Both the underlying ADD COLUMN limitation and this documentation issue give me significant concerns in using DSQL for critical workloads.
Conclusion
There is a lot to love about this Vaultwarden Serverless concept. There are also significant concerns with DSQL, which is a critical piece of the solution. How do we reconcile the concerns with the benefits?
I’ll start first with workload-agnostic takeaways. The core Lambda + S3 + CloudFront + SES components are rock-solid. They can also be used with any off-the-shelf database backend, including other AWS solutions like Aurora Serverless. But based on the learnings from this POC it would be hard to recommend DSQL for most workloads due to:
The inability to perform multiple schema changes in a single transaction
The lack of support for basic functions like adding a column with constraints
Poor information architecture within the DSQL docs that make it hard to assess all the limitations relative to upstream PostgreSQL up front
However, my takeaway for Vaultwarden is more nuanced. The database requirements are well defined (e.g. no current usage of Foreign Keys beyond their definitions in the schema) and the data can be easily backed up via pg_dump. Further, the Bitwarden clients cache database-stored items locally and can re-export them all without needing access to the API service. If my API service went down, I could still migrate all my items to the official Bitwarden service (or other third-party service) from an export from any one of my clients. I also feel comfortable operating on top of DSQL for my own personal use, knowing that I can dig into the details and address issues if they arise. But I also wouldn’t recommend others deploy Vaultwarden using DSQL unless they can do the same.
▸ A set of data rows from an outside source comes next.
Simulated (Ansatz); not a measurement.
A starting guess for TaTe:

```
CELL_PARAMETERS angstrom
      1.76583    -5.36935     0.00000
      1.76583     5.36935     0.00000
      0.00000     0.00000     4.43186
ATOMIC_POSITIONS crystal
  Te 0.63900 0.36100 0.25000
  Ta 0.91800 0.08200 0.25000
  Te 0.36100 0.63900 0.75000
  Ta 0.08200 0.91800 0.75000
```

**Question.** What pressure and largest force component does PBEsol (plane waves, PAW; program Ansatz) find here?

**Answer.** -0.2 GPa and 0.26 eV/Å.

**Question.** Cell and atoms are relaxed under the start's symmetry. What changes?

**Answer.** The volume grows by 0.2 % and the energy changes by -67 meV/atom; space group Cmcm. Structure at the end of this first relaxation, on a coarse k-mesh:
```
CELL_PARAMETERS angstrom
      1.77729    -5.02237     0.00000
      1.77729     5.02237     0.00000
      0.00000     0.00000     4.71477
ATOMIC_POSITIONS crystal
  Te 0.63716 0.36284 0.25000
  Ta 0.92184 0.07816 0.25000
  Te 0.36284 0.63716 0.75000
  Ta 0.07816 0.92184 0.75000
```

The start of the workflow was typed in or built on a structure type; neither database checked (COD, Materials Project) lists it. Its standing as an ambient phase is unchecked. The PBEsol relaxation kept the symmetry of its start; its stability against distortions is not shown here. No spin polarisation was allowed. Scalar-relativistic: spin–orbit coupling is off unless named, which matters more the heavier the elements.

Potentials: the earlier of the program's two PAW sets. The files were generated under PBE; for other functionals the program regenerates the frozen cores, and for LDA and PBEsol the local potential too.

That said, I love the promise of DSQL, and I hope that over time many of these limitations will disappear. It would be great to have a truly serverless relational database that worked for the majority of existing and new workloads.
I’ve since learned that most password managers increased the default number of PBKDF2 iterations they use to generate the vault decryption key from your master password, which literally makes it take longer to unlock a vault. The time it takes to unlock your vault is proportional to the difficulty of brute force attacking a vault, and CPUs/GPUs are faster than ever, so increasing the default number of iterations was a good thing. That said, there is a new algorithm on the block, Argon2, which prevents brute force attacks via larger memory space usage rather than just CPU cycles, meaning vaults unlock faster. My password manager didn’t support Argon2, giving me another reason to look elsewhere.
AWS coined the term “Serverless” with the launch of Lambda, where the meaning included “instantaneously scales up and to zero.” Other orgs within AWS got jealous of Lambda’s adoption rate and decided to slap “Serverless” onto new offerings that merely autoscaled, slowly and oftentimes not to zero. /me looks side-eyed at Aurora Serverless, which lacked scale-to-zero until recently, and even then takes up to 15 seconds to resume from zero.
Depending on who you ask. SQS launched in beta first, S3 reached GA first.